Shape {14, 24} — 14 feature channels over 24 field positions:
Channel 0: own_count_1 (blot)
Channel 1: own_count_2
Channel 2: own_count_3
Channel 3: own_count_overflow (float)
Channel 4: opp_count_1
Channel 5: opp_count_2
Channel 6: opp_count_3
Channel 7: opp_count_overflow
Channel 8: own_corner_mask (1.0 at field 12)
Channel 9: opp_corner_mask (1.0 at field 13)
Channel 10: final_quarter_mask (1.0 at fields 1924)
Channel 11: quarter_filled_own (constant 1.0 across the 6 fields of any filled own quarter)
Channel 12: quarter_filled_opp (same for opponent)
Channel 13: dice_reach (1.0 at fields reachable this turn by own checkers)
Global scalars (dice, scores, bredouille, etc.) embedded as extra all-constant channels, e.g. one channel with uniform
value dice1/6.0 across all 24 positions, another for dice2/6.0, etc. Alternatively pack them into a leading "global"
row by returning shape {K, 25} with position 0 holding global features.
Size: 14 × 24 + few global channels ≈ 336384
C++ change needed: ObservationTensorShape() → {14, 24} (or {kNumChannels, 24}), kStateEncodingSize updated
accordingly.
Training setup change needed: The AlphaZero config must specify a ResNet/ConvNet rather than an MLP. OpenSpiel's
alpha_zero.cc uses CreateTorchResnet() which already handles 2D input when the tensor shape has 3 dimensions ({C, H,
W}). Shape {14, 24} would be treated as 2D with a 1D spatial dimension.
Benefit: A convolutional network with kernel size 6 (= quarter width) would naturally learn quarter patterns. Kernel
size 23 captures adjacent-field "tout d'une" interactions.
### On 3D tensors
Shape {K, 4, 6} — K features × 4 quarters × 6 fields — is the most semantically natural for Trictrac. The quarter is
the fundamental tactical unit. A 2D conv over this shape (quarters × fields) would learn quarter-level patterns and
field-within-quarter patterns jointly.
However, 3D tensors require a 3D convolutional network, which OpenSpiel's AlphaZero doesn't use out of the box. The
extra architecture work makes this premature unless you're already building a custom network. The information content
is the same as Option D.
### Recommendation
Start with Option B (217 values, flat 1D, kStateEncodingSize = 217). It requires only changes to to_vec() in Rust and
the one constant in the C++ header — no architecture changes, no training pipeline changes. The three additions
(quarter fill status, exit readiness, corner status) are the features a human expert reads before deciding their move.

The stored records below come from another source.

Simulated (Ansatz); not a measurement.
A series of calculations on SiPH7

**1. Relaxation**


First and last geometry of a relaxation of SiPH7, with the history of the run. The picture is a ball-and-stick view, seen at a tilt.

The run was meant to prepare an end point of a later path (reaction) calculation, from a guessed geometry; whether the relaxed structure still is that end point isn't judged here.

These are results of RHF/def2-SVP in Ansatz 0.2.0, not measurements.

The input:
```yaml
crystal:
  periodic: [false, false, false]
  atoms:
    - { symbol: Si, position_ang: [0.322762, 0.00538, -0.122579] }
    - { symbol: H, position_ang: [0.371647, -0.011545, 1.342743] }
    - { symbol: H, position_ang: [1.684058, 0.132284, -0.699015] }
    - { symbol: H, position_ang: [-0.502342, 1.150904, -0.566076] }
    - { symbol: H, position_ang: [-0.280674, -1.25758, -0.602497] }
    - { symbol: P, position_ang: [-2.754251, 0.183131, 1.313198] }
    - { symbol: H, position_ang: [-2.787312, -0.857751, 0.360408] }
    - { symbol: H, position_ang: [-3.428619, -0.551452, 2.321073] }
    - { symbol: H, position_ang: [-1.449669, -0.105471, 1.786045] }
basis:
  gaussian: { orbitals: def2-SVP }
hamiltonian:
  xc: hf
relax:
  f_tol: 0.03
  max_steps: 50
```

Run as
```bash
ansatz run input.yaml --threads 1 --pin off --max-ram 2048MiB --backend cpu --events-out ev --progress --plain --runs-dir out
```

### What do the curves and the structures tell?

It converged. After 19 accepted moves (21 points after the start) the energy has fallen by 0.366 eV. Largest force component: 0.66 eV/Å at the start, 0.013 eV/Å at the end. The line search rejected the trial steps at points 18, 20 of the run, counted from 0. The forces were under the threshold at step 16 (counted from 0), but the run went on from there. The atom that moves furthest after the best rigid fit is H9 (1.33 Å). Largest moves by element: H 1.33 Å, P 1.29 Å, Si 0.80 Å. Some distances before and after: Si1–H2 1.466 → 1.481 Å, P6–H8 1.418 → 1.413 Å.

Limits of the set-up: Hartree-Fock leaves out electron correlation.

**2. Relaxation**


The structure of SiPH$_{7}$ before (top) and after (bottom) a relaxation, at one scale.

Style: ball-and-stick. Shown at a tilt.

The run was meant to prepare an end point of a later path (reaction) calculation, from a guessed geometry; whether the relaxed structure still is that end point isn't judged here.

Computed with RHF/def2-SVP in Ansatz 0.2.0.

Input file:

Plan Option D as a follow-up once you have a baseline trained on Option B. The 2D spatial CNN becomes worthwhile when
the MCTS games-per-second is high enough that the limit shifts from sample efficiency to wall-clock training time.
Costs summary:
| Option | Size | Rust change | C++ change | Architecture change | Expected sample-efficiency gain |
| ------- | ---- | ---------------- | ----------------------- | ------------------- | ------------------------------- |
| Current | 36 | — | — | — | baseline |
| A | 204 | to_vec() rewrite | constant update | none | moderate (color separation) |
| B | 217 | to_vec() rewrite | constant update | none | large (quarter fill explicit) |
| C | 227 | to_vec() rewrite | constant update | none | large + moderate |
| D | ~360 | to_vec() rewrite | constant + shape update | CNN required | large + spatial |
One concrete implementation note: since get_tensor() in cxxengine.rs calls game_state.mirror().to_vec() for player 2,
the new to_vec() must express everything from the active player's perspective (which the mirror already handles for
the board). The quarter fill status and corner status should therefore be computed on the already-mirrored state,
which they will be if computed inside to_vec().
## Other algorithms
The recommended features (Option B) are the same or more important for DQN/PPO. But two things do shift meaningfully.
### 1. Without MCTS, feature quality matters more
AlphaZero has a safety net: even a weak policy network produces decent play once MCTS has run a few hundred
simulations, because the tree search compensates for imprecise network estimates. DQN and PPO have no such backup —
the network must learn the full strategic structure directly from gradient updates.
This means the quarter-fill status, exit readiness, and corner features from Option B are more important for DQN/PPO,
not less. With AlphaZero you can get away with a mediocre tensor for longer. With PPO in particular, which is less
sample-efficient than MCTS-based methods, a poorly represented state can make the game nearly unlearnable from
scratch.
### 2. Normalization becomes mandatory, not optional
AlphaZero's value target is bounded (by MaxUtility) and MCTS normalizes visit counts into a policy. DQN bootstraps
Q-values via TD updates, and PPO has gradient clipping but is still sensitive to input scale. With heterogeneous raw
values (dice 16, counts 015, booleans 0/1, points 012) in the same vector, gradient flow is uneven and training can
be unstable.
For DQN/PPO, every feature in the tensor should be in [0, 1]:
dice values: / 6.0
checker counts: overflow channel / 12.0
points: / 12.0
holes: / 12.0
dice_roll_count: / 3.0 (clamped)
Booleans and the TD-Gammon binary indicators are already in [0, 1].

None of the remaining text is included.